5.3          For the purpose of implementing a full and complete release, the Executive expressly acknowledges that the releases given in this Agreement are intended to include, without limitation, claims that the Executive did not know or suspect to exist in the Executive’s favor at the time of the Effective Date (as defined in Section 6.2 below) regardless of whether the knowledge of such claims, or the facts upon which they might be based, would materially have affected the Executive’s decision to enter into this Agreement; and that the consideration given under this Agreement is also for the release of those claims and contemplates the extinguishment of any such unknown claims, despite the fact that certain state law(s) may provide otherwise.  The Executive acknowledges that the Executive may discover facts or law different from, or in addition to, the facts or law that the Executive knows or believes to be true with respect to the claims released in this Agreement and agrees, nonetheless, that this Agreement and the release contained in it shall be and remain effective in all respects notwithstanding such different or additional facts or the discovery of them.

5.4          The Executive declares and represents that the Executive intends this Agreement to be complete and not subject to any claim of mistake, that the release herein expresses a full and complete release and that the Executive intends the release herein to be final and complete.  The Executive executes this release with the full knowledge that this release covers all possible claims against the Released Parties, to the fullest extent permitted by law.

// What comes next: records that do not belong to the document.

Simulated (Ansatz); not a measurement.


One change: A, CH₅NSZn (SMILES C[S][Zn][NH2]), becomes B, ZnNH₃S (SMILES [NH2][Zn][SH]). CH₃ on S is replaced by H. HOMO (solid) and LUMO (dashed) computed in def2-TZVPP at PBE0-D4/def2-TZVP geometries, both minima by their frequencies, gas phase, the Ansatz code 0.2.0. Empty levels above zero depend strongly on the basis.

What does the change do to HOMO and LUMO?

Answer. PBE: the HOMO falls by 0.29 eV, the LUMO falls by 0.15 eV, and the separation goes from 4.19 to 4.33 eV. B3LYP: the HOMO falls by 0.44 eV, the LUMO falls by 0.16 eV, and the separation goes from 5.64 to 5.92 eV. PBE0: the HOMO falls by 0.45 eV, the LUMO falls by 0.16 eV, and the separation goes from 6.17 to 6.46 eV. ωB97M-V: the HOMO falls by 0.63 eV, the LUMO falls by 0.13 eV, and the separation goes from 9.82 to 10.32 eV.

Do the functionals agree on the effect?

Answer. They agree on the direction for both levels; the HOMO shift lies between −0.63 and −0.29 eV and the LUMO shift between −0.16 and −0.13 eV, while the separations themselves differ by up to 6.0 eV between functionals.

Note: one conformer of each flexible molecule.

5.5          The Executive represents that, as of the date of this Agreement, the Executive has made no assignment to any third party of any legal claims against any of the Released Parties, and that the Executive has not filed any lawsuits, charges, complaints, petitions, claims or other accusatory pleadings against the Company or any of the other Released Parties in any court or with any governmental agency regarding the matters released in this Agreement.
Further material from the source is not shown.